Every so often I like to check in with my friends at
yournovel.com, to see what new offerings they have in terms of personalized romance and detective novels. As you may recall, back in 2008 they
put me and my wife Theresa in one, and I haven't been able to stop referring to my "baton" and my "big pen" ever since. Referring of course to ... a baton and a big pen. What? Oh, get your mind out of the gutter.
Anyway, they've got their usual interesting options in their ever-expanding repertoire, including:
- Vampire Rhapsody: "Humans unexpectedly encounter vampires." Isn't that always just how it happens?
- Paris Short Stories: "Ooh La La - 2 Short Stories set in Paris." And if there's not at least one reference to the main character's "Eiffel Tower," you can ask for your money back.
- Sandhills Fore-Play: "A golf-fantasy book." Why should Tiger have all the fun? Although if you're a true golfer, your fantasy will probably involve shooting six under par.
There's also a sequel to the detective novel I appeared in last time, and they were nice enough to send me my own personalized version. This one is called
A Reunion to Die For, in which my wife (and fellow private detective) and I get snowed in at a hotel holding a class reunion, and there are crimes committed, and there are lots of scenes in hotel rooms with talk of stick shifts and tent pitching. In fact, bad double entendres must be the first thing they teach you in detective school.

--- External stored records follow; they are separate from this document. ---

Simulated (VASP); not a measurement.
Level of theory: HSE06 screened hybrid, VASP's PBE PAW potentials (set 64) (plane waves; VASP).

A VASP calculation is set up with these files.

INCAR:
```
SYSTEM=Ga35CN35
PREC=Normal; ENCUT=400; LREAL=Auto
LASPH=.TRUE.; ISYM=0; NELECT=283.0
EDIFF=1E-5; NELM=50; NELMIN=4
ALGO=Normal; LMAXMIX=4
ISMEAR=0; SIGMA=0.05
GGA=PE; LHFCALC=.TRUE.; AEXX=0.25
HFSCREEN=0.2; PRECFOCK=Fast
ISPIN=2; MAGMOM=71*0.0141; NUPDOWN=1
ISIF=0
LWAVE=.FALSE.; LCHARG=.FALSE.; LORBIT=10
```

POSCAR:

I won't go into detail (a good detective doesn't kiss and tell, or any of the other things they describe me doing in this book and tell), but I will admit it's a kick. And in a detective novel, unlike in real life, like
Frank Drebin I can shoot people without getting arrested.
1 comment:
Peter,
Peter,
I've said it before, and now I'm glad to have a chance to say it again, "You are funny."
All best and keep that big pen in your holster. I think mixing metaphors is proper in detective novels, also.
Fletch
PS: I am not the writer but the publisher.